I strode onto the bus, Keane drifting from my earbuds and a peculiar scene caught my eye. As I strode to the back of the bus, I couldn’t help but continue to turn around to glance at a man that was sitting in the front of the bus. He was tall and lanky, a beige fedora hiding the top of his jet black hair and a pair of aviators hiding his eyes, and around his neck he had a pair of arms from the little boy sitting in his lap. And as I stood towards the back of the bus, I couldn’t help but look at the man interact with the child. Every movement the child made, every string of babbled words that came out of the child’s mouth, every shift in position the child made- the man sat captivated, listening, interacting, adapting.

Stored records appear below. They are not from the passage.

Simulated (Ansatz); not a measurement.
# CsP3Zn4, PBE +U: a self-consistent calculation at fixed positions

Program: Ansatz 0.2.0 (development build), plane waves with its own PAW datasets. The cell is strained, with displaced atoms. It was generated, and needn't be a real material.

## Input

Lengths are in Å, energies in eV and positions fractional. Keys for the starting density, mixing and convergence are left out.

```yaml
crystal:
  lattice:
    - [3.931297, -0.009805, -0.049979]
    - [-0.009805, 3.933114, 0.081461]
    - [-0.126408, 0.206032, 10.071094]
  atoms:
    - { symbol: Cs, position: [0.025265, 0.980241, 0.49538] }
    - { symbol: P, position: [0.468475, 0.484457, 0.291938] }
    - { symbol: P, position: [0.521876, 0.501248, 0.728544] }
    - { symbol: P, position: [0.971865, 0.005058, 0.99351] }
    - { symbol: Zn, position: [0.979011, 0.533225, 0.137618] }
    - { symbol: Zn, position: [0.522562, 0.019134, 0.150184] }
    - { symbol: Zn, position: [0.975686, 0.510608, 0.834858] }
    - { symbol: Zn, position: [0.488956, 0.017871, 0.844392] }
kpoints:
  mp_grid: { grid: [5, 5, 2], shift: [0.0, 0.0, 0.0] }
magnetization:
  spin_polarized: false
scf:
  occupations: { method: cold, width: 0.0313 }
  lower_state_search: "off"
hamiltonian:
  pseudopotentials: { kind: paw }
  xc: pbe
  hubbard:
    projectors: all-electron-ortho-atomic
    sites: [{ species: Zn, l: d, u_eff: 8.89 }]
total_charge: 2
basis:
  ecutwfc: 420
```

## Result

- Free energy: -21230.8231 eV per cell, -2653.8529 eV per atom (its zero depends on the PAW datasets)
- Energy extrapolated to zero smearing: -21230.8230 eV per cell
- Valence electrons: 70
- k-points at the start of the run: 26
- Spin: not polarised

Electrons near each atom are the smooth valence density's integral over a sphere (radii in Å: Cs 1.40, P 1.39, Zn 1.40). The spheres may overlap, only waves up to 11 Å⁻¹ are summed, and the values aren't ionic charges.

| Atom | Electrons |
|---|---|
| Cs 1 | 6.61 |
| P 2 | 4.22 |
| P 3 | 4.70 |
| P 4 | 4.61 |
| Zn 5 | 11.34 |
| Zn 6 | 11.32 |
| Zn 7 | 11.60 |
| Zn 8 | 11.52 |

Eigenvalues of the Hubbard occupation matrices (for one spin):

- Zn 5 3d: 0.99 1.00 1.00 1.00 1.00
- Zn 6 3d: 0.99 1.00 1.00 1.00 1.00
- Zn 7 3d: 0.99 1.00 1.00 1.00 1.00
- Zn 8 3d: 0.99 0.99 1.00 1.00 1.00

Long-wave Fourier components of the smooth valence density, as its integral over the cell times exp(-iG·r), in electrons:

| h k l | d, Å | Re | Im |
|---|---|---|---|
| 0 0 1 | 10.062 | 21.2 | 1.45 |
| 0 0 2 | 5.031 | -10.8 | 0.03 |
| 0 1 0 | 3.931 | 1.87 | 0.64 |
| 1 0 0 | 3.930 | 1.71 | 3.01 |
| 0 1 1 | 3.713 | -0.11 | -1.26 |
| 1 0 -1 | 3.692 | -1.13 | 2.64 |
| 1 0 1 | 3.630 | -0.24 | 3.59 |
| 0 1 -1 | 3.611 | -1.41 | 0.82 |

Maybe it was the difference in hair color, but for some reason I could not relate the two people. To me, they were a random pairing of child and adult- a pair that was brought together to ride the bus together, hand in hand. This was part of their mystique- I wanted so badly to be the man, to be able to love a child, to be able to engage with him, to be able to love the child even though it might not be his own. I was compelled sit across from the man and introduce myself- maybe start a conversation, just to ask him how he did what he was doing.
And as the bus rolled to another one of many stops, the man and the child got up, and I suddenly hoped to see the man get off the bus and let the child go, that as soon as the child was off his lap, he would stop caring because he wasn’t weighed down. But then I saw the man walk onto the sidewalk, child dangling from his arm and I immediately regretted my hope. The bus drove away and I watched the father and his child romp playfully on the sidewalk.
I hope to be able to love like that someday. Even if the child I get in the family I start isn’t mine by blood, I want to love him or her like the man loved his child.
Today, I felt a twinge of paternity.